DEACON POMPEY H. BUTLER

        was born in Whitehall, Bryan county, Georgia, December, 1841. In April, 1853, he was converted and united with the Macedonia Baptist Church into the full membership, of which he was baptized the following July by Rev. Mr. Fuller Harmon, who was a missionary preacher laboring in Whitehall and other portions of Bryan county.

        In 1865 he went to Savannah, where he placed himself under the watchcare of the First African Baptist Church, over which Rev. William J. Campbell was then presiding. One year later, in 1866, he drew his letter from the Macedonia church and became a full member of the First African Baptist Church.

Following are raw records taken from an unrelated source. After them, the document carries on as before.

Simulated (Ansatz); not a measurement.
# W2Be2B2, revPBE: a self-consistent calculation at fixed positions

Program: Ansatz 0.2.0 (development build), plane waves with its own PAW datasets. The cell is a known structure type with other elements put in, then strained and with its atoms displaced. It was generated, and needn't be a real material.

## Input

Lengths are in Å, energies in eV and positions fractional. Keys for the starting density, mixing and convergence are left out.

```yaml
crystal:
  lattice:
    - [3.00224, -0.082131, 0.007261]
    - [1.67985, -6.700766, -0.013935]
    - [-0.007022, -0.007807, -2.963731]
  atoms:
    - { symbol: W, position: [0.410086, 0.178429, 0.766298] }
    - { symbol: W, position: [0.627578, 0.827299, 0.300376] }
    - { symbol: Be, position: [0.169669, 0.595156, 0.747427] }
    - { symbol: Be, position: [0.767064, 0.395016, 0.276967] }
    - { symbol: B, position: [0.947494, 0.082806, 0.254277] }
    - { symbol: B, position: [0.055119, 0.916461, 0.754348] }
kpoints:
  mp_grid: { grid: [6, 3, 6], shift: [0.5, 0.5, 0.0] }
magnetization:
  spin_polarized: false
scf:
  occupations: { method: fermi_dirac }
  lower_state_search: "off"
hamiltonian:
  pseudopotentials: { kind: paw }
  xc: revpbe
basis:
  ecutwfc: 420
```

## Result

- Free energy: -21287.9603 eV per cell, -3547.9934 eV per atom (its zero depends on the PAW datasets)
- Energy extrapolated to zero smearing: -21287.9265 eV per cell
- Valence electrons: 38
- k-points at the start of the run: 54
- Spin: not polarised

        Here he won the respect and confidence of all, and was in due time promoted from the ranks of the laity to official standing. January 31st, 1869, he was chosen deacon, which position he held continuously fifteen years and one month, discharging his duties faithfully and acceptably.

        By the unanimous consent of the church he was licensed to preach September, 1885. Feeling the need of some preparation for his work, he went to the Atlanta Baptist Seminary, where he devoted some three year's to earnest study, and made decided progress.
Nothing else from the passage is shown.